The smallest square number which is exactly divisible by each of the numbers 6,9 and 15 is _________. A) 100 B) 400 C) 900 D) 1024
Hint: We have to find the smallest square number which is exactly divisible by each of the given numbers so that we have taken LCM by using the prime factorization method. And we have to make LCM a perfect square by multiplying with a positive real number.

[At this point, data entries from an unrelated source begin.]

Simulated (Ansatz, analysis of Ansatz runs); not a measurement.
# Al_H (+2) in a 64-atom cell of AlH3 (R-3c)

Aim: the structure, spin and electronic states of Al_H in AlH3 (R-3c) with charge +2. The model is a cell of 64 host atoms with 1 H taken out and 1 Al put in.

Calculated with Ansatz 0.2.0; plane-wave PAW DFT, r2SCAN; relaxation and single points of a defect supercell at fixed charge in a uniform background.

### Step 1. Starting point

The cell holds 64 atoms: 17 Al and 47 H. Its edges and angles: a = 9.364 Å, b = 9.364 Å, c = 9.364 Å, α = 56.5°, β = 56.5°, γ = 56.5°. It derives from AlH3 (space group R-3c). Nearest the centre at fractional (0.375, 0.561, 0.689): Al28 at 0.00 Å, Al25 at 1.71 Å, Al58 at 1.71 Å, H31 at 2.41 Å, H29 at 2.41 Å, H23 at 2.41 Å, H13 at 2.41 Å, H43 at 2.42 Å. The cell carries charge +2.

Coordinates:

Complete step-by-step answer: As we know that we have to find the smallest square number which is exactly divisible by each of the numbers 6,9 and 15 So we take LCM (LOWEST COMMON FACTOR) by prime factorization method. So LCM of 6,9,15 \[6 = 2 \times 3\] $9 = 3 \times 3$ $15 = 3 \times 5$ From this LCM of 6,9,15 = $2 \times 3 \times 3 \times 5$ LCM of 6,9,15 = $90$ So we have $2 \times 3 \times 3 \times 5$ but this is not a perfect square To make $2 \times 3 \times 3 \times 5$ as perfect square this we have to make equal pair of 2,3,5 as we see that 3 is in pair but 2 and 5 is not in pair so to making pair we have to multiply it by 2,5 so that it is perfect square. So we multiply it by 2 and 5 we get $2 \times 2 \times 3 \times 3 \times 5 \times 5$ So the required square number is $900$ So option C is the correct answer.
Note: An important point of this question is making squares by multiplying numbers. If same question say about smallest cube than all the step are same but LCM that we find, we have to convert this in cube for cube we have to make pair of three same digit like $4 \times 4 \times 4$. We can find LCM by using a division method so in this we have to multiply all the divisors to find LCM.